Once you’ve selected the best person for the job, your final task is to convince candidates to accept the offer. A job offer email can make or break that decision.
When to send a job offer email
A job offer email should be the conclusion to the hiring process, so it should contain a summary of everything you’ve discussed so far. Ensure that all parties involved agree with legally binding details, such as the terms of employment or the company’s expectations.
A golden rule to convince candidates is to always extend the offer verbally before sending the email. This way, you won’t accidentally get stuck in a second wave of negotiations, leaving both you and your candidate exhausted instead of excited.
How to send a job offer email
There’s a couple of considerations to be made when sending a job offer email. First, you should decide between sending the offer letter as either an email attachment or in the body of an email.
Sending a PDF version of your employment offer letter as an email attachment is a professional way of going about it. It’s also convenient for your candidate; a separate document is easier to file away and return to if necessary.
However, make sure that you do include a brief personalized message in the email body. After all, you’ve had multiple conversations with this candidate – distancing yourself might come out of nowhere. Therefore, pick a particular tone of voice that matches your applicant’s personality.
You could also send your offer letter in the body of the email. This way, the candidate will see the complete offer letter immediately after opening the email instead of having to download an attachment.
Though, do remember that legally binding details are still crucial to discuss and include, even if the hiring process was laid-back and somewhat informal.

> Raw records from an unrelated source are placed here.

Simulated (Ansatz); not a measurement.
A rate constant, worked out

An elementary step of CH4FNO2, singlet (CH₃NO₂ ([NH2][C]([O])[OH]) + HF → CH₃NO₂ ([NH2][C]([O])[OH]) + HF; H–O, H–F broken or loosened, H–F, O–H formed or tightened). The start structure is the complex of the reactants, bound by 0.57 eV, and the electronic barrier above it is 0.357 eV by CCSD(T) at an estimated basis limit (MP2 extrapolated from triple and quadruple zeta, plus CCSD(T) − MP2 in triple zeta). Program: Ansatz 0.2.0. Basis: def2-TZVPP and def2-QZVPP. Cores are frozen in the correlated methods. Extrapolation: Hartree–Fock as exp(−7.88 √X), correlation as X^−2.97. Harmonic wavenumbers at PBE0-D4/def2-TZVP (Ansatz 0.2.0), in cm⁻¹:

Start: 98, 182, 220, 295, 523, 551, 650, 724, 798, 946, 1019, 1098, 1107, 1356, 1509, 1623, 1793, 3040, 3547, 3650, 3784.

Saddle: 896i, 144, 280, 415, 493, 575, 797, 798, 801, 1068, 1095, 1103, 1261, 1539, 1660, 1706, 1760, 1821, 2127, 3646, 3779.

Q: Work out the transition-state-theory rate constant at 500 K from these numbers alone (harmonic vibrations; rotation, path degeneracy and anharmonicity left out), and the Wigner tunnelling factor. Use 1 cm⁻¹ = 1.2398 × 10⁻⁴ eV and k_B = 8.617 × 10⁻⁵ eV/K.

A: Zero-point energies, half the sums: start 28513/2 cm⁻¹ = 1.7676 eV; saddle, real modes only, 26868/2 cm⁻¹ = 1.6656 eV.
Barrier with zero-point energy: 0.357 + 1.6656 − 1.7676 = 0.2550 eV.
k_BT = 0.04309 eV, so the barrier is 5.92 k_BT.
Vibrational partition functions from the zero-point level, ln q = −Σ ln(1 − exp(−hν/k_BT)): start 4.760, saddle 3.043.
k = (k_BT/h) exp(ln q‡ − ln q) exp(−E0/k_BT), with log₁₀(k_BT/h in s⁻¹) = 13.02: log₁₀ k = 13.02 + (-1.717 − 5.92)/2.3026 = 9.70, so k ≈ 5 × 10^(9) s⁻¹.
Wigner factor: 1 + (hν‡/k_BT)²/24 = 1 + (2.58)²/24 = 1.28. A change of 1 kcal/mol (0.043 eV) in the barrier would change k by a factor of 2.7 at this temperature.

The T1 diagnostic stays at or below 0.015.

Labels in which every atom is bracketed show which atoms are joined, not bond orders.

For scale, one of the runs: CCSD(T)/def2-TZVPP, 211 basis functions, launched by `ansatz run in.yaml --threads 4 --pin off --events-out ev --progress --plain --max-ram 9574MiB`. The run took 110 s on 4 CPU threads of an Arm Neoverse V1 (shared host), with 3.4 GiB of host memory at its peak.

What should be included in a job offer
As discussed, a job offer email should contain a summary of all the relevant information you and the candidate have discussed. Examples are:
- Job details
- Contingencies, if applicable
- Deadline for accepting/declining the offer
- Your contact details
Extra tips for convincing candidates
As a bonus, you can attach relevant documents and resources to help the candidate make an informed decision. But don’t overdo it: you’re aiming for information, not overkill.
Such attachments can range from the company’s annual report to a personalized message from the candidate’s potential new colleagues using Videotape. Anything goes, as long as you’re confident that these extras fit with your applicant’s personality.